Acuite Ratings and Reseach on Monday reaffirmed the long-term rating of double-A minus to the Rs 300 crore secured redeemable non-convertible debenture issued by Tourism Finance Corporation of India (TFCI) but revised its outlook from stable to negative.
The revision in the outlook is driven by an increase in stressed assets (gross non-performing loans and investments and 50 per cent of investments in security receipts) from Rs 100.23 crore as on March 31 to Rs 168.29 crore as on September 30, mainly due to slippage in one large account.
Acuite said any further slippages in asset quality could impart a negative bias to the rating. Based on discussions with TFCI management, the agency said adequate provisions have been the mode for these stressed exposures.
TFCI was incorporated in 1989 as a public financial institution to cater to the financial needs of the tourism industry.
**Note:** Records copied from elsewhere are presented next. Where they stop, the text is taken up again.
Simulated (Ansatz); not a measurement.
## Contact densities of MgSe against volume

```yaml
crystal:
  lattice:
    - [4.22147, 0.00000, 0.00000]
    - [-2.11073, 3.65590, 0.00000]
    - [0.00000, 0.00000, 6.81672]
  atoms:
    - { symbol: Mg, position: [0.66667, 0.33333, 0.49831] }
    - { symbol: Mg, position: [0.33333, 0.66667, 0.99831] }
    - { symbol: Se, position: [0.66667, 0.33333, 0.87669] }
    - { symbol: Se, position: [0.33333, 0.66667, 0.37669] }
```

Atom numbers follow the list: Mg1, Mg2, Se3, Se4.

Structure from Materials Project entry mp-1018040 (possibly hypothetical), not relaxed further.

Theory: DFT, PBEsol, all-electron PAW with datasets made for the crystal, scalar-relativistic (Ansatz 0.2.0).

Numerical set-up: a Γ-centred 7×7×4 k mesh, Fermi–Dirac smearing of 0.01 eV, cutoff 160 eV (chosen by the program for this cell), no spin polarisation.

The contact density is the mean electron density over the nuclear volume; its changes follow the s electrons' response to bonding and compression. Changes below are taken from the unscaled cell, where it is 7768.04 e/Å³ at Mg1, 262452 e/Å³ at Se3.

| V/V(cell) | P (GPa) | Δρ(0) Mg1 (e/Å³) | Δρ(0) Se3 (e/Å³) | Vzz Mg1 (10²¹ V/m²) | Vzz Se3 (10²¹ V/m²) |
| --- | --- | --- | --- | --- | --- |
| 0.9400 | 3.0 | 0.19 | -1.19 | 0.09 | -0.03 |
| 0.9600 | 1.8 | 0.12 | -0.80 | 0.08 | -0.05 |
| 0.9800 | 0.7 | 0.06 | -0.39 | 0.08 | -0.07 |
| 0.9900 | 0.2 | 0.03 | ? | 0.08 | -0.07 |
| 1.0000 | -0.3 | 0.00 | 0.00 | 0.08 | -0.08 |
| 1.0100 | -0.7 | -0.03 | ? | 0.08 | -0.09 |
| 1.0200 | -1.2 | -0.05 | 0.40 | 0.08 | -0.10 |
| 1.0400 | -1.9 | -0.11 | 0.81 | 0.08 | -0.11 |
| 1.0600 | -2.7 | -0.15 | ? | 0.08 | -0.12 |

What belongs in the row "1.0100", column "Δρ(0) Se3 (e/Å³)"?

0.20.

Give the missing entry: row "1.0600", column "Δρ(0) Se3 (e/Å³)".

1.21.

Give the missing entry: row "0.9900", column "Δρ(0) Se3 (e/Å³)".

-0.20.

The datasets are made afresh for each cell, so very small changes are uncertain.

Acuite said TFCI has a healthy mix of medium to long term borrowings, cash credit and term borrowings from banks (35 per cent) with a maturity of five to ten years and borrowings in the form of non-convertible debentures from capital markets (65 per cent) with the maturity of 10 to 12 year period.
Further, it provides a loan with a maturity of eight to ten years, leading to healthy asset-liability management.
"Low gearing and medium to long term nature of its borrowings provide TFCI with adequate flexibility to manage its asset-liability management and acts as a buffer to possible liquidity shocks," said Acuite.